Rosa Parks, the black woman whose 1955 protest action in Alabama marked the start of the modern US civil rights movement, has died at the age of 92.
Mrs Parks' refusal to give up her seat to a white man on a bus prompted a mass black boycott of buses, organised by Baptist minister Martin Luther King Jr.
His protest movement brought about the 1964 Civil Rights Act, which outlawed racial discrimination in the US.
Mrs Parks' lawyer said she died in her sleep at her home in Detroit, Michigan.
It was revealed last year that she was suffering from progressive dementia.
"She sat down in order that we all might stand up - and the walls of segregation came down," civil rights leader Jesse Jackson said.

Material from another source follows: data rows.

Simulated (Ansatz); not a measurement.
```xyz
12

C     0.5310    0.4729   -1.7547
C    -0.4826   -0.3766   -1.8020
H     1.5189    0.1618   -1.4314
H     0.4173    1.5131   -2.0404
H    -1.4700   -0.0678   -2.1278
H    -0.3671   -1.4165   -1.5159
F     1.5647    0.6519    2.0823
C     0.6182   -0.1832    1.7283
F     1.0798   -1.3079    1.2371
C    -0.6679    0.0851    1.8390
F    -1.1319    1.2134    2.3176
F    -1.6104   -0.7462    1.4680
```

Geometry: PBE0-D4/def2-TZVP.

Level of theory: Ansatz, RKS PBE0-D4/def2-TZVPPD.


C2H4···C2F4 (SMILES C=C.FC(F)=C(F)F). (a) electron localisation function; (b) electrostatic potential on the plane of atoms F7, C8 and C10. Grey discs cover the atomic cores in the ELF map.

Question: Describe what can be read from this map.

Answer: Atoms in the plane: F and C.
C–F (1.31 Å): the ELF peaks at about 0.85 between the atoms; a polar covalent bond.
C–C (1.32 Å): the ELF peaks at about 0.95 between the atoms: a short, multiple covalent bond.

He said her legacy would never die, and added: "In many ways, history is marked as before, and after, Rosa Parks."
"The nation lost a courageous woman and a true American hero," Massachusetts Democrat Senator Ted Kennedy said.
"Her quiet fight for equality sounded the bells of freedom for millions," he said.
Detroit Mayor Kwame Kilpatrick said: "She's an example for all people. For one, I would not be standing here but for her sitting down and standing up at the same time."
'I had a right'
Mrs Parks was a 42-year-old seamstress when she made history.
On 1 December 1955, Mrs Parks refused to give up her seat on a bus in Alabama to a white man, defying the law. She was arrested and fined $14.
For years before her arrest, Mrs Parks had been active with local civil rights groups, which were looking for a test case to fight the city's segregation laws.
Her arrest triggered a 381-day boycott of the bus system organised by the then little-known Rev Luther King Jr, and the protest led to the desegregation of the transport system.
Speaking in 1992, Mrs Parks said of her famous bus protest: "The real reason of my not standing up was I felt that I had a right to be treated as any other passenger. We had endured that kind of treatment for too long."
She was awarded the Presidential Medal of Freedom in 1996, and the Congressional Gold Medal, the nation's highest civilian honour, three years later.
Democratic Congressman John Conyers, from whom she worked in Detroit from 1965 until she retired in 1988, described her as "an almost saint-like person".
"She was very humble, she was soft-spoken, but inside she had a determination that was quite fierce."